MotoGP Interview Ben Spies

Cycle News Staff | December 18, 2010

In his rookie season in the MotoGP World Championship, Ben Spies thrived. He led a race, earned pole position and finished second in his home GP in the Red Bull Indianapolis Grand Prix, but it was the pole on Saturday afternoon at Indy that he remembers most about his season.

“From even finishing second to leading the race at Indy, the moment that I knew how big it was and I got a super happy feeling from was at Indy when I qualified on pole,” Spies said in an impromptu press conference at the Long Beach Motorcycle Show after being presented with a Roland Sands-built Yamaha YZ450F Supermoto bike. “I kept looking at the board and I saw that the clock was done, but I knew somebody could still be on a lap. I was watching and watching and almost running off the track. Once I saw that we had pole, I stopped on the backstraightaway to do my practice start and all the fans were lined up on the fence and they were losing it – jumping up and down and screaming. I got goose bumps then and that was a big deal for me, starting on pole at Indy. It’s a famous place for the Americans and to do that… that’s when I felt I did something for the home crowd and that was the moment for me.”

Last year is last year and Spies is hoping to move on to bigger and better things. He wants to be more than just the fast new kid. He wants to run at the front and win races. This year he will do so on the factory Yamaha team as a teammate to World Champion Jorge Lorenzo. So far so good, he says.

“The first test went well and I’m definitely happy with how the test went,” Spies said. “The bike’s not majorly different, but pretty much in every department it’s better. And working with the factory team… it’s just a dream. We got to the last step and now we just have to see what we’re made of. We’ve got a great manufacturer behind us and a great group of guys so I’m just looking forward to it.”

The goal is simple: To win.

“To do what I haven’t done before and win a race,” Spies said. “We haven’t won a race and obviously we haven’t won a championship [in MotoGP] and that’s a dream for me. The goal is to be better than we were this year. We were always just off the back of the front guys, so to run with the top guys and be battling for America and representing… we’re definitely not the person that everybody is looking at right out of the gate, but we’ll try and sneak up there. This is the first year for me in a few years where I won’t be the young kid, the rookie or the new guy learning tracks… I don’t have any excuses next year so we need to step up for sure.”

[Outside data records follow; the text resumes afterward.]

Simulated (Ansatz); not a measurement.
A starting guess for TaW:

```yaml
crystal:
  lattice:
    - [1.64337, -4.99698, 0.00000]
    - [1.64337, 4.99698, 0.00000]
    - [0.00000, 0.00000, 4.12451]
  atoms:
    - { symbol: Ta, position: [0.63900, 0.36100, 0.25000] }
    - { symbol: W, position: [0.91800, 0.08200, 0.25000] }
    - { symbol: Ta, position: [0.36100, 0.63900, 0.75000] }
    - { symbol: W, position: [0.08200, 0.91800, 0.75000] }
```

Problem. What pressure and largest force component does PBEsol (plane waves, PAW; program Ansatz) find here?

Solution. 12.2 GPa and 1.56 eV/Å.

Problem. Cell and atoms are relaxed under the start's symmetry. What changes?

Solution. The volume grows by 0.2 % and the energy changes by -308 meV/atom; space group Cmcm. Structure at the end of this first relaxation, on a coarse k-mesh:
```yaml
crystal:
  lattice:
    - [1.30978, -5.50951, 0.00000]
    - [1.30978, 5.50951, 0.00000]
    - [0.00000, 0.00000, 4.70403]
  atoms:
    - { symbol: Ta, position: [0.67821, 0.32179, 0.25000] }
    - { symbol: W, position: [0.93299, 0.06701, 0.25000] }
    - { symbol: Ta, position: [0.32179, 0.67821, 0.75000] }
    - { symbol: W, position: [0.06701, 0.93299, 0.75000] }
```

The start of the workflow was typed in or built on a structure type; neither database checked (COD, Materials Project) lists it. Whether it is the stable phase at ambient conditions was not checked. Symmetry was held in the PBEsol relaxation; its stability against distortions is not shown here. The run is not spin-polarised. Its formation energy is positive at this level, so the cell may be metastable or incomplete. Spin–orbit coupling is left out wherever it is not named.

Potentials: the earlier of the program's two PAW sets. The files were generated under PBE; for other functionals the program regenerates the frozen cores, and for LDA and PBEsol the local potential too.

Valentino Rossi and Casey Stoner have changed teams. Rossi moves to Ducati with Stoner headed to Honda. Much has been made of both moves. But the rider to beat remains the same, Spies says.


“The most dangerous guy for next year is definitely Jorge [Lorenzo]. He’s on a great bike as we know. He’s got a lot of good things about him as a rider. When he had to step up this year, he stepped up. When he had to back off, he knew when to back off. A lot of people thought that maybe he was fading or was in a low period and then when everything was done at Phillip Island, he was back up there rolling again. I think him, Casey [Stoner] will be fast and Valentino [Rossi] has a lot of work to do with the Ducati, but he’s one guy I’m not putting money against. There’s 16 or 17 guys who are fast out there, but I would say Jorge for sure. He’s the one with the bullseye on his back.”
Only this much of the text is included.